Open Access policy at USI

New USI Open Access Guidelines


USI published its Open Access Policy Guidelines, which define the general approach that the University intends to adopt with regard to Open Access to the results of scientific research, a key element in the dissemination of scientific and economic knowledge and innovation.


Università della Svizzera italiana (USI) conducts scientific research of international importance and contributes to the development of its area of reference by supporting the transfer of knowledge, innovation, entrepreneurship and cultural and scientific debate. It is therefore a priority that the findings of its research are disseminated at local, national and international level in the most efficient way possible.

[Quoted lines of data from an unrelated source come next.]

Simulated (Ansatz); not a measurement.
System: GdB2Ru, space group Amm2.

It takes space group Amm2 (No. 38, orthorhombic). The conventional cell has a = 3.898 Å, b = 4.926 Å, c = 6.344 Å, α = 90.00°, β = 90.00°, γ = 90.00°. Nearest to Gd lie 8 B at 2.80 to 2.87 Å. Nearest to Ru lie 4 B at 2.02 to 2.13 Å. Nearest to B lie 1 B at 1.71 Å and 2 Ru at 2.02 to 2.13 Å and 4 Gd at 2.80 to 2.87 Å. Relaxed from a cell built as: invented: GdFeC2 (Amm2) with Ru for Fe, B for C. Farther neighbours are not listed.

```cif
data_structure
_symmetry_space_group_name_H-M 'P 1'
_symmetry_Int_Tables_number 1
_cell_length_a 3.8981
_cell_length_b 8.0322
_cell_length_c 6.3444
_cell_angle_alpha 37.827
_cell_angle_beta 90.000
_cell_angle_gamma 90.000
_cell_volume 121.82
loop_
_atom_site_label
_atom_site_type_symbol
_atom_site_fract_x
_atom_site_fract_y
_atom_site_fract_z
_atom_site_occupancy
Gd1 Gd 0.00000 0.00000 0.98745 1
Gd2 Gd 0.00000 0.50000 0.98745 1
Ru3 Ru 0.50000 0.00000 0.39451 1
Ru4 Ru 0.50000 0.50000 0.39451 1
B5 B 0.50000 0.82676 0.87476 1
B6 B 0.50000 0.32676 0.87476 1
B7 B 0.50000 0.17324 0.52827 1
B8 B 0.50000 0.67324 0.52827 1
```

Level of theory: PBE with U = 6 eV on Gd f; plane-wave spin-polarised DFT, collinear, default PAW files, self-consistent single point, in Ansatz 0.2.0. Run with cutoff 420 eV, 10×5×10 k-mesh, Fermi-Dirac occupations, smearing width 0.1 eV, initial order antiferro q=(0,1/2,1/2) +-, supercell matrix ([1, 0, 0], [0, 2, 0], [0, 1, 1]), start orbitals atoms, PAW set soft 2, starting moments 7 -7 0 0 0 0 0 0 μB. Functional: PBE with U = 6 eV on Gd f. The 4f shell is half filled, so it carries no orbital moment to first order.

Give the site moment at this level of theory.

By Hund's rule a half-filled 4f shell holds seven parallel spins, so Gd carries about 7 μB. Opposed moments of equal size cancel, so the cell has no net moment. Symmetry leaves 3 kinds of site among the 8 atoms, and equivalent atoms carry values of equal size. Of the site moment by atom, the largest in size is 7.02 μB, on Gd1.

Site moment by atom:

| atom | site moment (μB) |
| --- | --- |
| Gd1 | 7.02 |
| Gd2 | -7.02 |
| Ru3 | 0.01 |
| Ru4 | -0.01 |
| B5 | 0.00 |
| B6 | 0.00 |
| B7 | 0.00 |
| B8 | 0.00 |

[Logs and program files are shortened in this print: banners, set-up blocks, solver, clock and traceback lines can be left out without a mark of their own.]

Open Access (OA) to the results of scientific research is based on the principle of knowledge as a shared resource: the results of academic research financed by public funds should, therefore, be immediately accessible to the public at no charge, so that they can be reused by third parties without restrictions. It has been widely demonstrated how OA boosts the visibility of research among researchers, the media and the general public. It thus promotes the transfer of knowledge and the rationalisation of financial resources available, while accelerating scientific progress.

USI, identifying itself in these principles, joined a significant number of scientific organisations, libraries, universities and research institutes in 2016, becoming the 552nd signatory of the Berlin Declaration on OA.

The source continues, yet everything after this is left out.